The University of Texas at Austin held its 6th conference on carbon capture and storage from 25th to 27th January, in a fully virtual format. This conference combined the research and other activities from the Gulf Coast Carbon Centre, the Texas Carbon Management Programme, the UT Energy Institute, and the Department of Petroleum and Geosystems Engineering.


The US Gulf Coast region is becoming a hotspot for CCUS project activities, onshore and increasingly offshore, with many announcements recently from major companies, and the University of Texas is an ideally placed and key institution for these developments.


To open, Gary Rochelle updated us on the Texas Carbon Management Programme (TxCMP) and its test campaigns of amine post combustion capture. Sue Hovorka updated us on the Gulf Coast Carbon Centre's (GCCC) work in the storage areas, including preparation for storage at the Gt scale, and the GoMCarb and SECARB projects and the monitoring of the CO2 from the Petra Nova project. The conference later split into two streams, one capture-orientated and one storage and broader orientated.
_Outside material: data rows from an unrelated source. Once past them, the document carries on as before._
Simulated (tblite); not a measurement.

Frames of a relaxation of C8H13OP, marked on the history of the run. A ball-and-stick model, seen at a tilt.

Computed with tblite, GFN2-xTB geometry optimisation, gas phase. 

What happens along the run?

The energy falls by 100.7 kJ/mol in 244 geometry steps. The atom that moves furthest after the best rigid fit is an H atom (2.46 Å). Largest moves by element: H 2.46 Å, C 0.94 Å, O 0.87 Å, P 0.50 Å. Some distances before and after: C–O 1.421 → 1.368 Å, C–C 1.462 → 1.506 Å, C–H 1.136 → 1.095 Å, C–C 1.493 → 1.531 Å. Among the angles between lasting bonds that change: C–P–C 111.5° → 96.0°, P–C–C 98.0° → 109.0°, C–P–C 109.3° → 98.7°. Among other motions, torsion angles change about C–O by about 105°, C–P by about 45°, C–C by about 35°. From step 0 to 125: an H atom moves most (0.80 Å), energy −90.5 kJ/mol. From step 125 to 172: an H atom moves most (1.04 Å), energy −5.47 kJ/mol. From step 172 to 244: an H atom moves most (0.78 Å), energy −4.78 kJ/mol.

Jennifer Wilcox, Principal Deputy Assistant Secretary for Office of Fossil Energy and Carbon Management (FECM) gave a plenary presentation on the Federal government's activities on CCUS and CDR, including their assessments of CO2 emissions from all major uses of all fossil fuels and their mitigations means. FECM's mission is deep decarbonisation and EJ. The priority technology areas are: point source CO2 capture, CDR, CO2 conversion into products; reliable CO2 storage; hydrogen production; critical mineral production from wastes; and methane mitigation. Dr Wilcox also described the new legislative provisions in terms of new funding for EPA Class VI work and addressing the regulatory barriers for offshore. A very recent development is the creation of an Office of Clean Energy Demonstrations, which will work with industry on demonstrations of clean hydrogen, CCS, energy storage, and small modular reactors.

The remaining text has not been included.